The Andy Smithson series is composed of five books by L.R.W. Lee; “Blast of the Dragon’s Fury,” “Venom of the Serpent’s Cunning,” “Disgrace of the Unicorn’s Honor,” “Resurrection of the Phoenix’s Grace,” and “Vision of the Griffin’s Heart.” From the first page of “Blast of the Dragon’s Fury,” Lee foreshadows a “strange and mysterious event” clearly. I too would categorize the protagonist, Andy’s, newfound magical life as “strange and mysterious.” In the series, there are some intriguing pieces of dialogue and scenes. Andy Smithson is not the most popular boy in his class nor do his parents truly encourage or support him. He considers himself ordinary until his destiny is revealed, Andy is the “Chosen One” to rid Oomaldee of their “curse.” Andy encounters lots of difficulties over the course of the series, even mortal danger.
In all honesty, I was confused about a few moments and references in the series. When a “wizard-looking man” transported Andy temporarily, it was unclear (to me) if this truly happened or he dreamed it. Being the “chosen one” (which automatically reminded me of “Harry Potter”), Andy may have had visions or felt a connection of some kind. And, what is a wizard-looking man? Does this imply he wore spectacles and a wizard hat (like Albus Dumbledore)? As the reader, I wanted more detailed descriptions at times because Lee created characters I was intrigued by and hoped to know more about. To be fair, this book is aimed at younger readers, who tend to prefer shorter descriptions.
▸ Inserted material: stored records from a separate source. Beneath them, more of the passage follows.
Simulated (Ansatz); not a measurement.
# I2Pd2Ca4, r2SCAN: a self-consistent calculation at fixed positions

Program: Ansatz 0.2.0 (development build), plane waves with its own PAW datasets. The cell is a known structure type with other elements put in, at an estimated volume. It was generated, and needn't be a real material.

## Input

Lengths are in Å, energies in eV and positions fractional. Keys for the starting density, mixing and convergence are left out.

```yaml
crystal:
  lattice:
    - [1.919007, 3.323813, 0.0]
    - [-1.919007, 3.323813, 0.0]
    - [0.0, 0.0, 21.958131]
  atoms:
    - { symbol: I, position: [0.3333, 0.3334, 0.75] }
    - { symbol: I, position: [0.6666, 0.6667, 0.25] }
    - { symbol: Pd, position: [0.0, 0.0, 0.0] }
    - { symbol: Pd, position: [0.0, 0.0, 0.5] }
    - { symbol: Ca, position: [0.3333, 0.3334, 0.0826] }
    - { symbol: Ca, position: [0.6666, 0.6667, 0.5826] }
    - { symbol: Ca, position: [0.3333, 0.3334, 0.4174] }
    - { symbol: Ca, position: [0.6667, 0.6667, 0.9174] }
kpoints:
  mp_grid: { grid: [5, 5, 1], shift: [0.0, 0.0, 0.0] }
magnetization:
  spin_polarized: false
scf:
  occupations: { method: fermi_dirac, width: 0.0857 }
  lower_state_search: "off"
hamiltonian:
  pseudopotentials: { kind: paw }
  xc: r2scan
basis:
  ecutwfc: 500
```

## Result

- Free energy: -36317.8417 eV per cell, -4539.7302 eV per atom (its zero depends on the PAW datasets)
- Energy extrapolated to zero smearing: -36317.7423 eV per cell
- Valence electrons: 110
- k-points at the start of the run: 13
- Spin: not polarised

The Andy Smithson series are told from a third person narrator’s point of view, but there are opinions and observations inserted into the novels that seem to be reminiscent of Andy’s thoughts. This gives the book a more humorous undertone and lively feel. Lee’s writing style offers the reader a unique experience.
In my opinion, it seemed as if the Andy Smithson series were inspired by “Harry Potter” to some degree. If young readers are missing “Harry Potter,” they may want to add this to their “to be read” list. There were quite a few similarities between the young-magical males Andy and Harry. When the story opens, Andy is ten while Harry was eleven, both are the chosen ones, lived in questionable households, and were boys who were raised in ordinary (magic free) worlds who enter mystical realms. Also, (no spoilers intended) while in their new environments, they are forced to battle dragons.
Lee used J.K. Rowling’s technique of explaining magical elements to the protagonist, Andy, who is unaware of the new world rules. Thus, the reader and character learn at the same time. In the novels, I was also reminded of King Arthur on a few occasions. Every time I saw the name Mermin, I mentally edited his name to Merlin upon each reading. Lee penned new names for her places and characters immersing the reader in her story. If someone wants a creative world, this may be their next read.
I would just like to thank R.W. Lee for providing me with signed copies of her series. As a fan of Harry Potter, I was happy to read something that reminded me of the magical world I have missed so much.